Third Cinema

Narrative / Non-narrative

However, Listen to Britain is not a non-narrative film, it does not have a “non-narrative style” (Lovell and Hillier, 1972 pp89). It has a narrative of images and, to a much greater extent, sound that propel the viewer through the film. The audience are not necessarily pushed forwards in a linear sense, but against the conventional narrative parameters of cinematic time and space into an aural dimension, an aural depth. It also clearly demonstrates Winston’s “Chrono-Logic”; the film has an internal narrative – the time span that the events on screen are occurring within – but also an external narrative of the duration of the film within its screening. Jennings utilises time as a cyclical emblem, reinforcing his ideas around the unstoppable recycling of events. He starts and ends at the same time of the day, drawing us into the idea that this is happening every day. He is giving his films a level of ordinariness and denies the audience the concept of narrative resolution – there can be no resolution in a cycle of events. In this way, Jennings is further substantiating his position of ‘other’ to the ideologies and films of the First and Second Cinemas.

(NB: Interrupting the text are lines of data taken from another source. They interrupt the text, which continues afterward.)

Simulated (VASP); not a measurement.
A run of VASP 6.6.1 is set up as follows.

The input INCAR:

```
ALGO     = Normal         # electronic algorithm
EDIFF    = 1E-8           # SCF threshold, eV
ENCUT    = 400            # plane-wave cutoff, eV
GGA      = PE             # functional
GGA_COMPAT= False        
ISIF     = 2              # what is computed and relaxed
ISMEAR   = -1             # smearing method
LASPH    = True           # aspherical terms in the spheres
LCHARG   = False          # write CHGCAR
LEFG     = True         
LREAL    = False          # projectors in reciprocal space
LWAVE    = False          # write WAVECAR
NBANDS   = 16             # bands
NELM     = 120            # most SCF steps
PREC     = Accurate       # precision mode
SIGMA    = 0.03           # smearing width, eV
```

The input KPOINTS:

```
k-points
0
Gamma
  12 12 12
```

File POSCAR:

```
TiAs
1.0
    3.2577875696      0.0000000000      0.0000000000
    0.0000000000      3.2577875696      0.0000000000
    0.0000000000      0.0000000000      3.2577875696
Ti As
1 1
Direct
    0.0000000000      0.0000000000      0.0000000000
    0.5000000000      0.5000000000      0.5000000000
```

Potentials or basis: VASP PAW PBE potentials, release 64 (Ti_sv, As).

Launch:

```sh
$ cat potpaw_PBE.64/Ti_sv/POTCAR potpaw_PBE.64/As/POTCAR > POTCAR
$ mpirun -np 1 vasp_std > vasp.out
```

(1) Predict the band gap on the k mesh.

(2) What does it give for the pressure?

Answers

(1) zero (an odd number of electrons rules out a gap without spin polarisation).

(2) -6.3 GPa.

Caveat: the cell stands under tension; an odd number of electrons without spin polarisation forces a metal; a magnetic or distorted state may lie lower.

This is not to say that Humphrey Jennings eschewed narrative form, instead he was entirely aware of the constraints that it imposes on the way the film is viewed. He uses these constraints on the films as a way of recognising the problems that a tight narrative structure can impose on Third Cinema. When he uses conventional narrative, as he does in A Diary for Timothy, he does so on an ultra simplistic level. He is acknowledging the presence of a contrived external control on the film, by reducing it to one of the most recognisable forms of story – the diary or memoir. By placing a basic narrative framework around the film, he again escapes the need of the audience to follow the narrative, and instead allows the film to be a continuous interaction between viewer and the film screening.